Think of sparging as rinsing and diluting. You sparge to dilute the concentration of sugar in the wort that remains absorbed by the grain. The higher the sugar concentration in the retained wort, the less sugar gets into your BK, so leads to lower lauter efficiency. Mash efficiency equals conversion efficiency times lauter efficiency.
If you just add the "sparge" water to the mash before running off any wort, then the retained wort has the same sugar concentration as the collected wort. If you drain all the wort from the MLT, and then add the sparge water, stir (or recirc) and run off again, then the retained wort has a much lower sugar concentration.
Let's do a numerical example: We'll use 8 lbs of grain, 8 gal of total brewing water, assume 0.125 gal/lb grain absorption, assume 100% conversion efficiency, and collect 7 gal of pre-boil wort. For the full volume mash (no sparge) we have the following:
Wort absorbed by grain = 8 lb * 0.125 gal/lb = 1.0 gal
Wort collected = 8 gal - 1 gal = 7 gal
Pre-boil & retained wort SG = 1.0335
Lauter efficiency = 82.4%
Now if we strike with 4.5 gal and sparge with 3.5 gal we have:
Wort absorbed by grain = 8 lb * 0.125 gal/lb = 1.0 gal
First runnings collected = 4.5 gal - 1 gal = 3.5 gal
First runnings SG = 1.0568
Second runnings collected = 3.5 gal (grain already saturated, no additional absorption)

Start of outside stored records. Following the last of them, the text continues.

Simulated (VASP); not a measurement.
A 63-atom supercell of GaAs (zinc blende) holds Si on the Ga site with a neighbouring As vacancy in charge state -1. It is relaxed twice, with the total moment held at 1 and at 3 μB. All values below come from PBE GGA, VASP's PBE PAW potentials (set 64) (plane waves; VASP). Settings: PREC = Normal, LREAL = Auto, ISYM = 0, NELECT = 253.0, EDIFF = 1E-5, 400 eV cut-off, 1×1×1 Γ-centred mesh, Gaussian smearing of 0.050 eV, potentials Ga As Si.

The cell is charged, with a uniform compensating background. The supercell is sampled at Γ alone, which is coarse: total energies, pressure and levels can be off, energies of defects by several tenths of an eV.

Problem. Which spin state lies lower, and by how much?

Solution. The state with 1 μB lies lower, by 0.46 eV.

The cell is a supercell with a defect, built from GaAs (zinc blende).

Second runnings & retained wort SG = 1.0171
Pre-boil SG (combined runnings) = 1.0370
Lauter efficiency = 91.1%
Both no-sparge and sparge will make beer, there is no "correct" way to brew. What's more important than your actual efficiency is the consistency of your efficiency. You need to be able to predict your efficiency in order to predict the OG from your recipe. How you want to proceed is up to you.